Figure 1 The blue supply line is constrained by monthly production – price data from 1994 to 2008 and shows how supply became inelastic to demand post-2004. As demand continued to rise, prices rose exponentially to $148 / bbl in July 2008 before crashing all the way down again. The blue supply line in this chart is shown as a faint blue dashed line in all other charts to provide a frame of reference.

But first a look at the recent response of oil price dynamics to fluctuations in supply and demand.

OPEC spare capacity

Part of the key to understanding how the global oil market performs is to look at OPEC spare capacity data which gives a picture of how OPEC have provided or withheld capacity to try and retain order in the oil markets. OPEC suspending their market interventions has caused the recent oil price rout.

Figure 2 OPEC have tried to maintain order in the oil market. Rather than allow price fluctuations to control supply and demand, OPEC have aimed for a price that suits them and tried to maintain it by reducing and increasing supply in tune to fluctuations in global demand and non-OPEC supply. The picture of OPEC spare capacity therefore reflects fluctuations in the global oil market.

Over the past 10 years there have been three market cycles. Two of those have had roughly 3 years duration and amplitude of roughly 2 Mbpd (Figure 2). These sit either side of a larger cycle of 4 years duration and amplitude of 4 Mbpd caused by the 2008 financial crash. These cycles represent OPEC responding to global demand and non-OPEC supply changes. The smaller cycles may be viewed as “normal” and the larger cycle as rather extraordinary. OPEC intervention provided price stability of sorts. Without it we have price volatility that requires production to be balanced by varying demand and varying non-OPEC supply.

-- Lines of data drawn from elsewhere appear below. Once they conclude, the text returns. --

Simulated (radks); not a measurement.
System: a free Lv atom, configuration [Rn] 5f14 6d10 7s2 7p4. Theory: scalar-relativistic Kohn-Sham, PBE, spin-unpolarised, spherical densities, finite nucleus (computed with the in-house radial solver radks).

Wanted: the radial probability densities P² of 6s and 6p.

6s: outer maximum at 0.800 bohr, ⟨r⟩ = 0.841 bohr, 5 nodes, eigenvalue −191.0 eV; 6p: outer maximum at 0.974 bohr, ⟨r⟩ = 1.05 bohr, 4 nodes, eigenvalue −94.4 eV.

The spare capacity data suggests that demand / supply imbalance may last three years, requiring 18 months to work through to the mid-cycle point where over-supply turns to under-supply. It is by no means certain that the market will respond to the same time dynamic when we are now dependent upon natural production capacity wastage to occur as opposed to OPEC simply closing the spigot. But this is all I have to go on. The downturn in the current price cycle began last July and we are therefore just 6 months in. Another year of pain to go for the producers, that is unless OPEC decides to intervene.

Supply or Demand Driven Markets?

It is also difficult to discern if the current over-supply state is down to excess production capacity or a reduction in demand. Both are likely but my opinion is that the price rout is demand driven with many parts of the global economy performing badly – Japan, China and the EU to name but a few. These are about to be joined by OPEC, Russia and Canada.

The graphic below from the newly published December IEA OMR (oil market report) tends to confirm this view. 4Q14 supply is flat while demand is down. By 1Q15 a 2 Mbpd supply-demand gap is beginning to open tending to confirm the position laid out above.

Figure 2b The oil supply-demand view from the December IEA OMR.

Scenario 1

In 2015 demand falls by 2Mbpd relative to summer 2014 peak. New 2015 non-OPEC production capacity of 1.4 Mbpd (OPEC forecast) does not materialise leaving the supply curve as it is today.

This leaves the oil price around $60 a year from now (Figure 3). In the interim the price may go a lot lower as production capacity continues to rise before falling back to current level at year end; and because of short term trends driven by speculation.

Figure 3 Scenario 1 December 2015. Supply capacity grows and then falls back to where it is today. Underlying ills in the global economy sees demand drop 2 Mbpd from the July 2014 peak. The price ends up at around $60 / bbl, where it is today. But in the interim may go on an excursion to lower prices followed by recovery. Note that the 2014 demand line is retained in other charts to provide a frame of reference.

In 2016, low price causes a fall in global oil production capacity of 1 Mbpd and an increase in demand of 1 M bpd. These very small adjustments see the oil price rebound to $105 / bbl by December 2016 (Figure 4). Every cloud appears to have a silver lining if you are an oil producer, but global oil production capacity is cut by 1 M bpd in the process.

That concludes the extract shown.